Arts for Social Cohesion (ASC) strengthens relationships of dignity, safety and mutual regard that in turn increase connection and collaboration across differences.

To cultivate these relationships, ASC combines powerful artistic experience with pedagogy to orchestrate conditions making it psychologically safe, easy and fun for people to: be curious, listen generously, get real and connect emotionally in ways that feel alive.

The Center for Combating Antisemitism recently identified ASC as one of three "high potential and high impact…strategic community-based projects well-positioned for moving the needle" toward deeper cross-community understanding. ASC was the sole arts-based initiative.
(Quotes from Center for Combating Antisemitism; Melissa Garlick, Associate Vice President, Center for Combating Antisemitism)

Leadership

ASC is led by Regie Gibson, inaugural poet laureate of the Commonwealth of Massachusetts, and composer/educator Guy Mendilow.
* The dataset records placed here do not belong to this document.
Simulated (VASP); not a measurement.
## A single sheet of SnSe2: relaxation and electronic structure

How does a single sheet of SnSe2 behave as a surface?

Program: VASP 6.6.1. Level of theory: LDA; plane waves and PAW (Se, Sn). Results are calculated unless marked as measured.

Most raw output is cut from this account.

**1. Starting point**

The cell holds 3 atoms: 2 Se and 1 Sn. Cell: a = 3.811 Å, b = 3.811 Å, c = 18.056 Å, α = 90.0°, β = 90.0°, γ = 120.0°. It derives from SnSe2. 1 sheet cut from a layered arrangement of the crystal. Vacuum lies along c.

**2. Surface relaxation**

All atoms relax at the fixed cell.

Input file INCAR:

ASC’s strength lies in synthesizing:

  • Rigorous artistry. For example, Regie is MA’s inaugural poet laureate. Guy has been arranging for/directing ensembles on international stages since age 13 (e.g., National Concert Hall, Taipei, Taiwan). Both honed their craft touring and directing on leading performing arts stages since 1998, from Celebrity Series of Boston and  “Promised Land” at Oprah Winfrey’s home to the Krannert Performing Arts Center;

  • Pedagogical expertise (e.g., Professorships at Berklee College of Music; Advanced pedagogy degrees; Residency design from the Navajo Reservation and rural Midwest to metropolitan centers since 1996);

  • Best practices in social psychology, emphasizing seemingly small, precise moves that, when carefully tailored, targeted and timed, make long-lasting, even snowballing impacts in people’s beliefs and inferences about themselves, each other and social situations. 

ASC’s Compass

ASC is guided by three generations of family lifework creating spaces where those societies deemed permissibly excludable would be respected as equals worthy of full regard (e.g., smuggling Jews out of fascist Hungary in WWII; founding Yad LaKashish / Lifeline for the Old striving for Jewish and Arab elders’ dignity, sense of purpose and contribution since 1962). ASC likewise draws on its directors’ experiences lived since childhood, and background in strengthening dimensions of belonging, verified by decades of replicated social psychology studies. 

ASC increases cohesion through: 

  • PROCESSES

    ASC designs and facilitates cohesion processes — from workshops and crowdsourced poems to lively dinners — carefully architected so people can lower their armor, connect emotionally and understand the experiences bringing a person to see, believe and choose as they do

  • PRODUCTIONS

    ASC produces live, original multidisciplinary/multimedia performances. Through powerful spoken word, score and theatrically projected sand animation, ASC’s performances explore real-world tales of choices people make in times of personal or societal change, especially unexpected grace in upheaval.  

  • PEDAGOGY

    ASC trains others in our approaches — tested over years and evaluated by partners like TogetherUp Institute and Incevia Policy Partners — for using the arts to strengthen relationships within and between communities. 

  • CONSULTANCY

    Arts for Social Cohesion's proposal and project design consultancy helps nonprofit cultural/arts organizations bring complex visions and missions to life.

What is Social Cohesion?

Social cohesion is a framework for thriving for groups of people, however small or large.


We understand social cohesion as the ongoing processes of:

  • Developing group members’ sense of being valued and treated with full regard, well-being, and voluntary social participation, while simultaneously

  • Ensuring visibility of different perspectives and experiences within the group, however granular, and simultaneously  and

  • Safeguarding group members’ equal rights and opportunities. 

Like a fractal, Social Cohesion is a pattern recurring on many scales, from interpersonal levels (a relationship between two friends, a family) to community levels (an organization, a neighborhood, a town) to societal levels (state, region, country, etc). At each level, the principles are the same but the strategies are likely to differ. 

The 4C’s Guiding Our Work

Why This Matters

Sustained, deepened inquiry strengthens awareness of our own and of others’ often-tacit assumptions about how we relate to the world and to one another.

Once we have heard someone’s story and understand more about how they have arrived at their beliefs and viewpoints, it becomes more difficult to dismiss/dehumanize them, even when we sharply disagree.

The process is dynamic and multi-directional.